Mazda 3 Review 2022 back right exterior

Is there a mainstream car manufacturer with a more attractive line-up at the moment than Mazda? The Mazda 3 in particular is quite a looker – but it's going to need more than sharp design to tempt you away from a Volkswagen Golf.

Fortunately, not only will the Mazda 3 turn heads of passersby, but its interior is just divine – with a premium feel and one of the most user-friendly infotainment systems on the market.

If there’s one thing that lets the Mazda down, it's the engines on offer. Mazda reckons its clever Skyactiv-X unit is a good substitute for diesel-power and, while it’s certainly efficient, it’s neither refined nor particularly fast. The lower-powered Skyactiv-G is even less punchy, which is a shame as the Mazda 3 is actually quite fun to drive once you’re up to speed.

Volkswagen ID.3

Year launched: 2020

Volkswagen ID.3 Review 2022 front

It’s funny how Dieselgate changed Volkswagen’s way of doing things. At one point, it was adamant that it would only launch electric versions of already established models (see the Volkswagen e-Golf and e-Up as examples). Now it’s introducing a whole range of electric models under the ID sub-brand, starting with the ID.3 and ID.4.
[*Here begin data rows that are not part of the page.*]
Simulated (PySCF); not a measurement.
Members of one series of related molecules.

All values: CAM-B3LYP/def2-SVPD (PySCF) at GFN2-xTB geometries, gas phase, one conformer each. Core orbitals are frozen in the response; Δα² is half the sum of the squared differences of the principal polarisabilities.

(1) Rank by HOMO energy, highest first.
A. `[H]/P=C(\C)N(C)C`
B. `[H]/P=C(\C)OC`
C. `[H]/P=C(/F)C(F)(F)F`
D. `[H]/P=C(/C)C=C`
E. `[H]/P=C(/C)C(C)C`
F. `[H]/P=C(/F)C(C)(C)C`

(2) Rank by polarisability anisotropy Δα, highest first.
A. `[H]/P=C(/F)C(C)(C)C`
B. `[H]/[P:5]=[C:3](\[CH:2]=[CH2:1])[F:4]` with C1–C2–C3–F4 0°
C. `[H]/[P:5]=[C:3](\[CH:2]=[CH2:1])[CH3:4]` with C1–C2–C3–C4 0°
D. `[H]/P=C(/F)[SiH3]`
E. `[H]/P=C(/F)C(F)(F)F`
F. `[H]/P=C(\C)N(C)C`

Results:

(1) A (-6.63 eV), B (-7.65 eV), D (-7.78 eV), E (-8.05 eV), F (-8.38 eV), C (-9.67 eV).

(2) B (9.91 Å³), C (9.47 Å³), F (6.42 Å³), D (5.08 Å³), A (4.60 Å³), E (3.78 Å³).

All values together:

As an introduction to electric cars, you could do a lot worse than the ID.3 hatch. Even the most affordable models can travel up to 217 miles between charges, while the ID.3 Tour boasts an almost petrol-rivalling 336-mile range.

For a car the size of a Golf, the ID.3 is enormously spacious. Its 385 litres of luggage space will be more than adequate for the majority of buyers (although the Kia e-Niro can pack more), while the rear seats split 60:40 and can be dropped within seconds.

Volkswagen Golf

Year launched: 2020

Volkswagen Golf Front Side View

Smartly styled and easy to drive, the Volkswagen Golf is one of the best hatchbacks on the second-hand car market. All models are generously equipped and spacious enough to cope with a growing family of four. 

A budget of £20,000 will give you a good choice of high-quality petrol and diesel models, with a manual or automatic gearbox. In keeping with its safe and sensible profile, the Golf gets lots of import safety kit. For example, Front Assist scans the road and will automatically apply the brakes if it detects an imminent collision with another vehicle or a pedestrian. 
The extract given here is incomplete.